Assorted Stories With Very Poor Transitions
Here's a tip for those of you about to become parents (Glen, pay attention): If your face ever feels damp, it's because you're bleeding. Your child's head is a +13 mace and the attack cannot be blocked. 3.1 units spend much of their day devising ways for their dome to hit your face at particle accelerator speeds.
I heard Eli 3.1 crying earlier this week and went to investigate. I asked him what was wrong, and he said "Mommy didn't laugh when I put underwear on my head."
This is a huge problem. Putting underwear on your head is always funny. It's part of the classic "Pilot to Bombardier" routine where you wear your wife's underwear on your head like a WWII leather flight helmet.
Not that I would know anything about that personally. But I've been told.
Gloria's mother is here for the weekend (her birthday). We were sitting around the kitchen table on Friday night, and Gloria brought out a birthday cake. Then she brought out these edgy, super-slim candles. They looked like the hippest cigarettes ever made, so hip that if you bought a pack, you'd never even smoke them, just have one hanging casually from your lip as you drank Turkish coffee at the local elitist street cafe.
Gloria lights these candles and they start to spark in a somewhat alarming manner. She quickly looks at the package and they are, in fact, sparkler candles.
I'm glad the Roman Candle version was out of stock.
So Gloria's mom starts to blow out these candles, about eight of them. She's in her early sixties and has high blood pressure, and even a short walk will leave her short of breath. These particular candles are very difficult to blow out, and when she finally gets down to only two left, three of the extinguished candles come back to life.
At that moment, I realize that I'm having some weird kind of insertion moment into a Six Feet Under episode. The signature opening of Six Feet Under is that someone dies in a highly unusual way. As I watch my mother-in-law's face get redder and redder, I realize she's locked in a life-or-death struggle with birthday candles, and if she doesn't extinguish them with the next breath or two she's going to blow a valve right there. I idly wonder if a home defibrillator might have saved her.
That's when I realize the fatal flaw in my scenario. On Six Feet Under, the obvious choice NEVER dies. It's the person you least expect--which, of course is me. As I'm waiting for death to strike, idly wondering what will kill me, I think about the home defibrillator again, and wonder this time if it would have saved MY life.

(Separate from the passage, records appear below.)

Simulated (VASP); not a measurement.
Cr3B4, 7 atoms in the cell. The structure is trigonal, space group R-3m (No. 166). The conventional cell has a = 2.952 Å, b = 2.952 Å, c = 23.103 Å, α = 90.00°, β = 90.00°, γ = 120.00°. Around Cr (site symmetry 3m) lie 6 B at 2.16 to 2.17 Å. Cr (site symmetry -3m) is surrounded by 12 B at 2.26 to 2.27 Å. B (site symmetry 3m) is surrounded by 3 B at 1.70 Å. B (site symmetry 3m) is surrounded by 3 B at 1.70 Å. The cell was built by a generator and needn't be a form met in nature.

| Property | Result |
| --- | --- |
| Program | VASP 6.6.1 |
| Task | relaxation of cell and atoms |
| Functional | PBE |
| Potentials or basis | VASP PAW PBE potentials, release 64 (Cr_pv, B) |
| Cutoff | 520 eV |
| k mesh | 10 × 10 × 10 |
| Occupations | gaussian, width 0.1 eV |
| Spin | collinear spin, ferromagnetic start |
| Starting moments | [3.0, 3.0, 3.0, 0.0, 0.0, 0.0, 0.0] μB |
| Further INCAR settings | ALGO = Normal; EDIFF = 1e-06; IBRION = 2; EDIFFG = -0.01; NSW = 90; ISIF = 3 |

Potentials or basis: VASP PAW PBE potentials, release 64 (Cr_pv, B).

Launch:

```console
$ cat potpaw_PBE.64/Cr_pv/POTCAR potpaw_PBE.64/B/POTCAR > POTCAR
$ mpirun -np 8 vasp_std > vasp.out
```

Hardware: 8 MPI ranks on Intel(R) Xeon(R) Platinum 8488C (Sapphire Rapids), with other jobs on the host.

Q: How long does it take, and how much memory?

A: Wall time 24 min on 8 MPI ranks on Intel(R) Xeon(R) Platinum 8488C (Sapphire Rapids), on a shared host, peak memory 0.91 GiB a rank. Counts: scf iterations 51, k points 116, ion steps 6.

It doesn't matter, of course. We couldn't have one, even if they cost six dollars and came with a free physician who lived in the closet under the stairs. No matter where we put the damn thing, Eli 3.1 would find it. We'd be sitting quietly on the couch one day, then suddenly we'd hear him yell "CLEAR!" followed by a large thump. This might or might not be followed by the cat racing down the stars at Formula One speeds.